To Russia, With Love
Yesterday, when I was at the public library to borrow holy paper wafers to bookbase (from freebase) on later, I spied a book of photographs in the new arrivals rack. A bright red piano with Moskova written in Cyrillic, irresistible. So I devoured it. I have never been to Russia, unless visiting a place imaginatively though literature counts. Consequently, Andrew Moore's photographs provide another superb tunnel to Russia, Rilke's spiritual homeland. From the quite pared down minimalism of "Ice Fishing, Vologda" to the baroque excess of the famed Amber Room in Tsarskoe Selo, Moore's camera swoops and dives, to hover lovingly and unsentimentally, over the Russian landscape. In this landscape, as can be expected, the human figure and face are completely subsumed, except in glimses such as this one of a family who call an abandonded missile base home. Through this process, Moore's photographs enable the viewer, for a moment, to be the man that Rilke wrote about in "The Book of Hours", thinking of Russia's open spaces:
"Sometimes a man stands up during supper and walks outdoors, and keeps on walking, because of a church that stands somewhere in the East.
And his children say blessings on him as if he were dead.

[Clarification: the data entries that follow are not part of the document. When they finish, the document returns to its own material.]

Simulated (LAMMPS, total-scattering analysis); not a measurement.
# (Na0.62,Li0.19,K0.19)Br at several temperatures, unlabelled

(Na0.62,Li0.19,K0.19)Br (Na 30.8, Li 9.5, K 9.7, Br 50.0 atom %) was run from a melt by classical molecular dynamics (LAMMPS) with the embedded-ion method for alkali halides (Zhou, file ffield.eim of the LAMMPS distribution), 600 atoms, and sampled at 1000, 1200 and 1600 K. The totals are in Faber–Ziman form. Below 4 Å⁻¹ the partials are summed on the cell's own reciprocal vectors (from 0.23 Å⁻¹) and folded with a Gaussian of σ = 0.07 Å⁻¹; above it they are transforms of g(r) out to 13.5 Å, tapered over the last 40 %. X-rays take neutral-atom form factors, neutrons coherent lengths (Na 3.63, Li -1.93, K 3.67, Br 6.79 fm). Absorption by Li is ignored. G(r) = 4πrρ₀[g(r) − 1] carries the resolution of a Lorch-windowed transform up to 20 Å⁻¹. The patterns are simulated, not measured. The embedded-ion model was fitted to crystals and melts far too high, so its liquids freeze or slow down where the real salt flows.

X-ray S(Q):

And another man, who remains inside his own house, stays there, inside the dishes and in the glasses, so that his children have to go far out into the world toward that same church, which he forgot."
-trans by Robert Bly
Perhaps, it is also time again for me to watch "Dr. Zhivago". I was in love with Julie Christie's "Lara" for weeks after I first saw this movie on TV many years ago. Oh, trivia note: Julie Christie was born in Assam, India.
...
And this talk of beautiful women nicely brings us to this Vanity Fair article on the devilish (ref: Bulgakov's "The Master and Margarita") nightclub scene in the capital of, what Granta in a recent issue called "The Wild East", Moscow. A section that particularly caught my eye:
"Karina, from Volgograd, is celebrating her birthday upstairs at the V.I.P. tables ringing the main dance hall. "All these girls come to Moscow," she says, casting her eyes at the sea of women below, many of whom have traveled great distances to hunt oilmen and those who own banks. "They're looking for a guy who will buy them a car and give them $100,000." Karina flicks her blond hair and it kaleidoscopes through all available light. "Not me. I came here for $10 million." In this society, it is mainly the men who practice the commerce. The fairer sex works the angles. It is clear from talking to Karina and others that these girls are not cheap. Instead of fighting for the Western ideal of gender equality, which is not an option, they have become super-feminine, exerting all the power a brutally beautiful woman can bring to bear, which is not inconsiderable.
"I like being taken care of," says Dunia Gronina, who owns a boutique shoe-and-accessory showroom that generates $5 million a year. To a certain mind, Russian women may be laboring under the yoke of patriarchy. But there is plenty of wisdom to go around. "Our moms, they say to us, 'The man is the head of the family, and the woman is the neck,'" Gronina says. "'Where the neck turns, the head looks.'""
The question is what will "feminists" have to say to these women? Are they "morally"/"ideologically" right in deploying what are obviously their strengths to a real situation for their own advantage? Questions. Questions. Tell me what you think.